291 F2d 67 Thompson v. United States
291 F.2d 67
John N. THOMPSON, Appellant,
UNITED STATES of America, Appellee.
United States Court of Appeals Tenth Circuit.
May 9, 1961.
Charles S. Scott of Scott, Scott, Scott & Jackson, Topeka, Kan., for appellant.
George T. Van Bebber, Asst. U. S. Atty., Kansas City, Kan. (Newell A. George, U. S. Atty., Kansas City, Kan., appearing with him on the brief), for appellee.
Before MURRAH, Chief Judge, PICKETT, Circuit Judge, and KERR, District Judge.
KERR, District Judge.
This is an appeal from a summary judgment rendered by the United States District Court for the District of Kansas in favor of the United States on the ground that the Court did not have jurisdiction over the subject matter of appellant's counterclaim.

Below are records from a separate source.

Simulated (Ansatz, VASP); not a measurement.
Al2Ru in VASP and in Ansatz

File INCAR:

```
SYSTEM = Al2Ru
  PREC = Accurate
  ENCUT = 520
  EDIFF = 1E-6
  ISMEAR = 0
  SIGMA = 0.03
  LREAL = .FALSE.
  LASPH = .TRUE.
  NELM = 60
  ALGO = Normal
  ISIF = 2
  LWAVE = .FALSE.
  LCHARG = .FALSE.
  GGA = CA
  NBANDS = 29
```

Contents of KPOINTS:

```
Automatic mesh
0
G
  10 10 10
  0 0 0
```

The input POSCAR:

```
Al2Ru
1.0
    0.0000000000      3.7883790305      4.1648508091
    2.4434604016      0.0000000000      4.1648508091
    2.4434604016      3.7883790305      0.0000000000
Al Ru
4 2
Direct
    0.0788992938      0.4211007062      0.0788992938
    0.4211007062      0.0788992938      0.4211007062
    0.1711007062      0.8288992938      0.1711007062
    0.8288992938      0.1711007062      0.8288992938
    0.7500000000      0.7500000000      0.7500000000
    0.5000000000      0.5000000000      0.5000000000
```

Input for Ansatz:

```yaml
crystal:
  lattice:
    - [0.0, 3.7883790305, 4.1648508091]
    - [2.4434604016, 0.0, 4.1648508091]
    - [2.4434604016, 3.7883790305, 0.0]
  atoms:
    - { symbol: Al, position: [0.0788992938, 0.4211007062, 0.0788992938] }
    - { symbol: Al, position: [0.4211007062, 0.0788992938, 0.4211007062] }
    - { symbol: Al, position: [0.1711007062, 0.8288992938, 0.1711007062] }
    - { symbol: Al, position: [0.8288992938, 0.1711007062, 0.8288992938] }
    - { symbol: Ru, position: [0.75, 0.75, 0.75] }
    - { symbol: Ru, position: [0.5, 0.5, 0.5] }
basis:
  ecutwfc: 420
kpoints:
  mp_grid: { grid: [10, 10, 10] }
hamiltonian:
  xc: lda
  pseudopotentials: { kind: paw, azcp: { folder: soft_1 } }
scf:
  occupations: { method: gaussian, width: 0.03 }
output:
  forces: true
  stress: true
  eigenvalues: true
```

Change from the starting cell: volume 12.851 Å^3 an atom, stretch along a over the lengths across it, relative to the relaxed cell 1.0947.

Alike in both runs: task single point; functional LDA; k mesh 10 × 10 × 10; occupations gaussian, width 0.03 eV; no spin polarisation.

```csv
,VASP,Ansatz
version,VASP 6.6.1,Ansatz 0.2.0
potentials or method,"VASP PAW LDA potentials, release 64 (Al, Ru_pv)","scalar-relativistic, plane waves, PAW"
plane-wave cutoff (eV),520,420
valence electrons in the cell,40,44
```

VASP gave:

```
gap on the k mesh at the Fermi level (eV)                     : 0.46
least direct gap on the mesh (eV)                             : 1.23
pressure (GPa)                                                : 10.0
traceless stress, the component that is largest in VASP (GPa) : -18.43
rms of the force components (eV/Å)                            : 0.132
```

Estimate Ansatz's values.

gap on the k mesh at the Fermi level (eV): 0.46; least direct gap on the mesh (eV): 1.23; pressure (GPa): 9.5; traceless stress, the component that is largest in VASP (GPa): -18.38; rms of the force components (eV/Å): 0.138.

The original action was commenced by the United States against appellant to recover the sum of $3,100.00. The complaint alleged that such sum was due the United States on account of overpayments made to appellant's mother as a Class E Voluntary Allotment for which no deduction was made from appellant's pay. Appellant denied that he owed such sum and that he refused to pay it. In addition to his answer containing denials and affirmative defenses, he filed a counterclaim against the United States alleging that he was damaged in the amount of $31,176.00 because he had been wrongfully, illegally and improperly discharged from the postal service on August 31, 1953. This claim was subsequently reduced to $10,000.00 by the amended answer, presumably for the purpose of bringing the amount of the counterclaim within the limitations of the Tucker Act, 28 U.S.C.A. § 1346. His answer and counterclaim were filed on December 17, 1959. The United States replied to the counterclaim and alleged, inter alia, that the court did not have jurisdiction of the subject matter of the counterclaim. The government's subsequent motion for summary judgment was granted by the district court.
The issues to be decided in this appeal are whether the district court had jurisdiction to adjudicate appellant's counterclaim and whether that question was properly raised by appellee's motion for summary judgment.
A motion for summary judgment lies whenever there is no genuine issue as to any material fact. It is not a substitute for a motion to dismiss for want of jurisdiction. If the court lacks jurisdiction it cannot render a judgment but must enter an order dismissing the action.1 We need not dwell on the improper manner in which the jurisdictional issue was invoked. It is elementary that the court's first duty is to determine its jurisdiction to entertain and decide a case on its merits. It must make this determination regardless of the impropriety of appellee's motion.2
Appellant did not satisfy Rule 8(a) of the Federal Rules of Civil Procedure, 28 U.S.C.A. He made no concise or plain statement of the grounds upon which the jurisdiction of the district court depends. He need not, of course, have recited the particular law upon which he based his claim, but he should have been sufficiently acute in the development of his claim to apprise the court of the grounds upon which he contends he is entitled to relief. This is not, however, the principal infirmity in appellant's counterclaim.
Applying the standard pronounced in United States v. Martin, 10 Cir., 267 F.2d 764, at page 769, appellant's counterclaim may not be permissively adjudicated even had it contained the essential jurisdictional requirements independent of the original action. It is indisputable that an action to recover damages for an alleged unlawful discharge from civil service employment is not "germane or reasonably incident to" the original suit by the Government to recover allotment payments. Neither do these actions "present common questions of law and fact" requisite to allow a permissive counterclaim against the United States.
If the appellant, as a discharged civil servant and a veteran has any judicable rights under any of the statutes which he argued in his brief, he must pursue them in an independent action and conform to the procedures set out therein.
We are in accord with the decision of the lower court but we are of the opinion that an order of dismissal, not a summary judgment, is the proper manner in which to dispose of the counterclaim. The judgment of the District Court with respect to the counterclaim of appellant will be vacated and the case remanded with directions to enter a judgment dismissing the counterclaim for want of jurisdiction.